The Ministry of Transportation and Communications (MOTC) is to draft regulations governing the testing of autonomous vehicles after the results of research by a third-party institution are published in January next year.

The nation has in the past few months intensified the testing of driverless vehicles.

The Kaohsiung City Government in June launched the nation's first test run of a self-driving bus, named EZ-10, at the Pier-2 Art Center.

The city said the bus would be used to shuttle attendees at the EcoMobility World Festival beginning on Sunday.

National Taiwan University (NTU) in July tested the bus for a week on a closed section of Shuiyuan Road on its campus in Taipei.

Last month, the Taipei City Government tested the bus on a controlled lane on Xinyi Road from 1am to 4am for five days.

The Changhua County Government on Sunday announced that it would be working with an NTU research team and the bus’ manufacturer, 7 Starlake Co, to test the bus near the Changhua high-speed railway station next month.

After a visit to Silicon Valley, Minister Without Portfolio Audrey Tang (唐鳳) earlier this month told the Chinese-language Economic Daily News that the government plans to establish testing grounds for autonomous cars, provided that local governments help the central government achieve the goal.

The issues related to autonomous vehicles are open for debate on V Taiwan, an online platform set up by the government on which people can discuss how laws should be stipulated or amended.

The discussions are to be closed on Saturday next week.

The ministry has tasked a third-party institution with looking into how other nations regulate the testing of self-driving vehicles, Department of Railways and Highways section chief Michael Chao (趙晉緯) said.

The department would stipulate or amend the regulations after the institution publishes its findings in January, Chao said.

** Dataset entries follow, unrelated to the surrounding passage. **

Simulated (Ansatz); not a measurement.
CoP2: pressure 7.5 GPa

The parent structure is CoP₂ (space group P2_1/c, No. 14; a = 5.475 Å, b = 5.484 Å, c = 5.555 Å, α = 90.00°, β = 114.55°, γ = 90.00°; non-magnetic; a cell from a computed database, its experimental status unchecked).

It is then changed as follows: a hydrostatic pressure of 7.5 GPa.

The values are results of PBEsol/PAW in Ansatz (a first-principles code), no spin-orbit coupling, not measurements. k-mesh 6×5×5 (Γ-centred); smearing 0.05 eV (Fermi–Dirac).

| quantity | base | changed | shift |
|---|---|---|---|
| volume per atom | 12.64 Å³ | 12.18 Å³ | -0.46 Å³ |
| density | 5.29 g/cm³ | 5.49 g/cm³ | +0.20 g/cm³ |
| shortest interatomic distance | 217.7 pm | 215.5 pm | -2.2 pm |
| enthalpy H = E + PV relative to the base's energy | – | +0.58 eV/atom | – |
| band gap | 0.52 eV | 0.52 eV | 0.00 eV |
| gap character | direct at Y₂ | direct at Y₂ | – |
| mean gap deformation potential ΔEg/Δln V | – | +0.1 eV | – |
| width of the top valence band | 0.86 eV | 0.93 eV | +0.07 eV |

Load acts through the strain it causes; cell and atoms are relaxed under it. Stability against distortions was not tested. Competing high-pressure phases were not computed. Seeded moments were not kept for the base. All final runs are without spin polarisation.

"Most nations only permit test runs of self-driving vehicles on regular roads along with human-driven vehicles. They inform the people or institutions running the tests about the rules they need to follow," he said.

None of the nations have come to the point where they need major overhauls of traffic regulations to allow the operation of autonomous cars, as the technology is still in development, Chao added.

The ministry is to ask people to submit plans for the testing of driverless vehicles specifying the vehicles’ use, the roads they would be allowed to access and the required liability insurances.

So far, only about 20 people have commented about the issue on V Taiwan.

Some said that the closed settings designed for the test runs must contain various scenarios.

It is not possible to know how the vehicles would react under emergency situations on regular roads if they are only tested during certain hours of the day or on controlled lanes, some of the commenters said, adding that test administrators should be required to propose plans on how to prevent accidents.

Others said that testing the vehicles on regular roads is unnecessary, because the nation lacks a well-established map system and sound road facilities. The benefits generated by the technology would be limited, they said.